Conceptive creativity vs designing spaces

My predisposition towards creating and refining interior spaces is getting the better of me again. Here we are in our new little home which we moved into — I avoid the word purchased since the bank still own’s 90% of it — in part because it was livable. Livable, yes, but not ideal.

First project underway, now complete.

The trick in part will be not putting too much time or money into the place, and working on projects that add the most value. The home isn’t in the best of neighborhoods and we won’t be able to add infinite value to the space with our projects. This, however, is a practical point of view. Merge this with a designer’s sensibility, which considers the practical as well as the aesthetic, and that’s where I’m headed.

The most expensive project will be replacing the kitchen cabinets. In our previous home we got away with painting and replacing the hardware, but the cabinets there were in better shape and more plentiful. We have a lot of saving to do before I tackle the kitchen. Before then will come removing the wall between the living room and kitchen (which is done), adding walls and flooring in the basement to create a family room and a bathroom (the bathroom is already partially plumbed) and painting inside and out.

Part of creating an organized studio space for myself to work in will be adding the walls in the basement. This is a relatively inexpensive project when you don’t include flooring, but it takes a fair amount of time. As in probably a month of weekends start to finish when you consider the wiring and pluming that will also be involved. And building in an entertainment center.

The struggle comes with another pervading inclination, that of creating works of art. Today I want to start a small series of paintings. My clay is either too wet or too dry at the moment (I’m still looking for a local supplier of a new clay body that I like since we moved) so I thought I’d do something in the way of conceptive creation, in this case painting (something I do on occasion). I quickly realized, however, the lighting over the new work surface I scrapped together is insufficient, so I’m back to thinking about spaces and projects around the house.

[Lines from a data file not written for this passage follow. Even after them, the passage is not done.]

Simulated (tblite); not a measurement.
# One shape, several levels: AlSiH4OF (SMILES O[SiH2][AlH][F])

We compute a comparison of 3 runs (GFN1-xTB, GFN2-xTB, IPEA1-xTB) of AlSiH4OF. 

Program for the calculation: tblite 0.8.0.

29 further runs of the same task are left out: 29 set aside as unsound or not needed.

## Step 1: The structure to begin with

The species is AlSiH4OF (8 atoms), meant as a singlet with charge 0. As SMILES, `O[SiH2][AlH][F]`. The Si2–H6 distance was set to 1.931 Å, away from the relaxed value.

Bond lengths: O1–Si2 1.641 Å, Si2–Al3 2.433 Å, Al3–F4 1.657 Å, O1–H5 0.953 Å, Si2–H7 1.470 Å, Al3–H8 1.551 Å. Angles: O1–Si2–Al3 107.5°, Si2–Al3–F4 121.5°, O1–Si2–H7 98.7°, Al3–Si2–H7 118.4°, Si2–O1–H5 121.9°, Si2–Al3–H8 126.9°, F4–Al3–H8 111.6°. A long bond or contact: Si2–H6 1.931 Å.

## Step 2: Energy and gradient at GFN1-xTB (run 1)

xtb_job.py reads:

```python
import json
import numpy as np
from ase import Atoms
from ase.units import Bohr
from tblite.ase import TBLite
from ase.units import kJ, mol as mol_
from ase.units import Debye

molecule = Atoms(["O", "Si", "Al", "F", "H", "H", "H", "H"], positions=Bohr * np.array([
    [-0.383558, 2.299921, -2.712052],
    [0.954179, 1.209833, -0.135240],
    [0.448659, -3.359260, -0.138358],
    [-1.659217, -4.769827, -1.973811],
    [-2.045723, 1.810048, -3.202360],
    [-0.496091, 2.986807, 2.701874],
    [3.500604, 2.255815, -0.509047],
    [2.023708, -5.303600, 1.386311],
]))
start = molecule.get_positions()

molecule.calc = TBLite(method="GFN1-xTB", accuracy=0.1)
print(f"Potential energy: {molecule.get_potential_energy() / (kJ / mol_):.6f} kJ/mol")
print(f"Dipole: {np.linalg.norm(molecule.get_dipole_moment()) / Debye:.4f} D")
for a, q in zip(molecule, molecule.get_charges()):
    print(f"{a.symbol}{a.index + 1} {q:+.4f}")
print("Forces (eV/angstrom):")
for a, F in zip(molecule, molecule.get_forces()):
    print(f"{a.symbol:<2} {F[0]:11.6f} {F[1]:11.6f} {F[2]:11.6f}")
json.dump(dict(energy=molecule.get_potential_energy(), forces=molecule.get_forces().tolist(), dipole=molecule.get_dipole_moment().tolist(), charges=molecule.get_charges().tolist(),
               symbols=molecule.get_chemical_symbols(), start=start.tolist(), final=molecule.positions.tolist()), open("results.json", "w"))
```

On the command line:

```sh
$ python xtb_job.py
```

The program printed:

It’s a vicious cycle for me.


About pcNielsen
Paul Nielsen founded The Aesthetic Elevator late in 2005. He owns a piece of paper, located somewhere in his house (not on the wall), stating that he earned a B.F.A. from the University of Nebraska around about 2001. While there, he studied studied architecture, graphic design and ceramics, graduating with a degree in studio art. Paul presently serves as communications manager for a small non-profit doing their print design and marketing. He spends as much time sculpting in his studio as possible — which is not nearly enough. Visit his website at

2 Responses to Conceptive creativity vs designing spaces

  1. jim janknegt says:

    We are almost constantly changing the way our home functions. In fact , I realized the other day, that except for one bathroom and two bedrooms we had modified every room in the house, some majorly, as well as adding on outdoor porches. I wondered, to my wife, why did we buy this house if we have changed so much of it? We liked the view from the front porch. And I like having projects to work on. I have a long list, just not enough time or money. And even though I probably should I do not think about resale value. I do what I like and what suits our family. It does cut into time for art work though.

    You might be interested in “the Timeless Way of Building” if you are not already:

    • pcNielsen says:

      Normally I wouldn’t be concerned with resell potential, but I’m viewing this dwelling as fairly temporary in the scheme of things and garnering some cash from it’s sale could be a tiny springboard towards the arts center.